Condor Call February/March 2013

Cuyama Peak Lookout, 1934–2012

The current issue of the Sierra Club’s Condor Call carries a short article about the Cuyama Peak Lookout tower I wrote for the regular “Soaring the Los Padres” column. Every other month, this column details the great work being done by the Condor Trail Association and some of the features along the Condor Trail. You can view the article here, but for your added convenience I’m also including it below.

One of the many attractions of the Condor Trail’s southern section is its proximity to Cuyama Peak, the 5883-foot promontory just north of the Dry Canyon section of the through-trail.

Cuyama Peak has in the last few decades been home to one of the few remaining lookout towers in the southern districts of the Los Padres National Forest. Sadly, the tower’s cabin here has finally succumbed to age, collapsing in early 2012.

Built in 1934, the Cuyama Peak lookout featured an H-braced 20-foot tower with a 14’ x 14’ cab; in this regard it is nearly identical to the Thorn Point lookout. And like Thorn Point, the Cuyama Peak lookout was also accompanied by an Aircraft Warning Service cabin during the World War II years. (The Cuyama cabin has in recent years also collapsed after more than a half-century of wind and weather, leaving Thorn Point as one of the few pairs still standing.)

Cuyama Peak Fire Lookout

Cuyama 1934_LPNF Archives
The Cuyama Peak lookout’s cabin (above) survived until just last year when it collapsed. It was built in 1934 when all the materials were hauled up to the site, as shown in the bottom photo. (Top photo by David Stillman, bottom from LPNF archives).

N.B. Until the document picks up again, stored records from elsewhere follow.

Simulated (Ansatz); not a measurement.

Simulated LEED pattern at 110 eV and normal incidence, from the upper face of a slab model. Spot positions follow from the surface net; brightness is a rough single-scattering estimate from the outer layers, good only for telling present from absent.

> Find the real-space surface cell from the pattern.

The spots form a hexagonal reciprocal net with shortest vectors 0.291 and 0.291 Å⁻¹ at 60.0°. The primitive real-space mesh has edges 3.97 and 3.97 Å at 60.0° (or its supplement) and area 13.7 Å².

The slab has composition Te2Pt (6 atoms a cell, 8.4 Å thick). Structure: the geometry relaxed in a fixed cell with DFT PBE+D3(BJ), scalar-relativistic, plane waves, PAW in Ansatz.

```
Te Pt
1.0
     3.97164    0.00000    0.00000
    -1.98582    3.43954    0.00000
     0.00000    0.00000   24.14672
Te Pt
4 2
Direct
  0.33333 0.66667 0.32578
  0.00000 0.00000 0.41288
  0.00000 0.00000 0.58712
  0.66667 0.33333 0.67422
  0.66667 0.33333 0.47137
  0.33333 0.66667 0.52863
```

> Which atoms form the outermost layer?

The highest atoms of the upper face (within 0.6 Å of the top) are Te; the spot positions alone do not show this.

In the 1990s and 2000s, the Cuyama Peak lookout had been used as a vantage point for those studying the local condor population; the peak’s proximity to the Bitter Creek National Wildlife Refuge as well as the nearby Sierra Madre ridge makes it an opportune point from which to view the endangered birds.

But because Cuyama Peak is also accessible to automobile traffic, the immediate area was often (and remains) littered by the detritus of lax target shooters and people indifferent to the litter they leave behind. The danger of such micro-trash to condors is well documented, and the Los Padres ForestWatch organized a microtrash clean-up here in 2008.

Now with the cab collapsed, the Cuyama Peak lookout’s deterioration is sure to only accelerate, and in time only the tower superstructure will remain, as at Nordhoff and Topatopa Peaks.

If you’ve not seen one of the historical lookouts in the Los Padres, go now … only a handful of the old guard remain.

Craig R. Carey is frequent wanderer of the Los Padres backcountry and author of Hiking & Backpacking Santa Barbara and Ventura (Wilderness Press, 2012). You can read his idle musings at www.craigrcarey.net.

Cuyama Peak Lookout article


Comments

One response to “Condor Call February/March 2013”

  1. Awesome that you frequent the towers and have knowledge of them. If I could, I would rebuild the cuyama/thorn point L.O. towers, and have them available for lodging under lock and key as well as direct permission from the USFS and or Mr Craig himself!